Wednesday, May 20, 2009

Ballots IN Parliament - realistic?

My friends,
I am continually saddened by the fruitless argumentation and sterile
conflict in our government circles - (and media). Sound, constructive
decision-making is hamstrung by bitter and pointless disputation. I note
that in Britain they achieved unity of purpose in WWII with coalition
government, after a terrible start without unity. In the beginning of
the present crisis I recall there was talk of a coordinated approach but
it quickly withered through the pressures and pride of partisan

Watching the children singing with enthusiasm at Grandparents' Day,
today, and admiring their excellent work, in classrooms proclaiming the
highest life values, I came to reflect - do our leaders uphold these
values? Does our style of conflict-based democracy support these values?
Will life beyond school cherish, or dash, their enthusiasm and hope?

They certainly deserve better - much better.

Why should we continue with the present divisive, partisan style of
politics when a simple change to an electronic secret voting system in
our parliaments would quickly result in independent representation, with
ongoing, effective, popular involvement, and a growing confidence in the
possibilities of sensible government, to plan well for a secure and
sustainable future.

What do you think?

Wednesday, May 13, 2009

Ethnics & Branch Stacking – a part of political life

Dick Gross (The Age Comment & Debate 12th May) comments: “It is legitimate to organise to increase a group’s political power. Stacking (is) just part of political life.
“It is a story about how all tiers of government operate to secure power bases that go right to the top of the political food chain.” Speaking for himself (as a Jew) Gross says: “we, and every other grouping, need it.”

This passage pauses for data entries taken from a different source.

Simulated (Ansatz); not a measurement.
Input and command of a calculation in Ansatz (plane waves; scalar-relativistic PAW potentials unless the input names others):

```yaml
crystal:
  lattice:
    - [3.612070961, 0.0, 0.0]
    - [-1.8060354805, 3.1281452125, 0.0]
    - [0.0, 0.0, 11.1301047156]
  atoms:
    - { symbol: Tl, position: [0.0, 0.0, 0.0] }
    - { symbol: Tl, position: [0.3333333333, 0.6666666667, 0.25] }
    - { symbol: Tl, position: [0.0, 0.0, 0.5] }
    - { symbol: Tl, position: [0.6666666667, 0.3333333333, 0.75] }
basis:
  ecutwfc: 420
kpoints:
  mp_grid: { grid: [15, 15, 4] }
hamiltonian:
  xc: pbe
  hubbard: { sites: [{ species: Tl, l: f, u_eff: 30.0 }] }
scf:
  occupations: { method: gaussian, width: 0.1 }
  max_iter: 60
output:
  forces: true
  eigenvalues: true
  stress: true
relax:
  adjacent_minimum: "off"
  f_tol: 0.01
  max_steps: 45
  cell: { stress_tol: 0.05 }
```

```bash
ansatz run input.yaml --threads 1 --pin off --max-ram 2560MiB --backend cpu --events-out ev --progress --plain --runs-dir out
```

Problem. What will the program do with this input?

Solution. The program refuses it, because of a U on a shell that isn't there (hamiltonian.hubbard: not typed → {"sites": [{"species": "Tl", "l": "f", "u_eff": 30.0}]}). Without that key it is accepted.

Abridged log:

It is clear enough that migrants from non-European countries are ethnic minorities, with their consequent difficulties and frustrations. Without seeking to pillory them (Gross notes that ‘anglo’ political manipulation tends to excite less criticism) we should realise the extent to which these so common attitudes diverge from the very central principle of democracy – the right to an equality of political power for every one of us.

Throughout the ages there have been the struggles to bring societies nearer to that philosophical ideal, (which possibly echoes the Jewish injunction to ‘Love Thy Neighbour’), to the Greek recognition of the Demos (the individual people who comprise ‘the people’), through Magna Carta, the French Revolution, British parliamentary reforms, the ‘Australian Ballot’ for elections and the Swiss ‘Initiative’ (giving their people the right to initiate referenda).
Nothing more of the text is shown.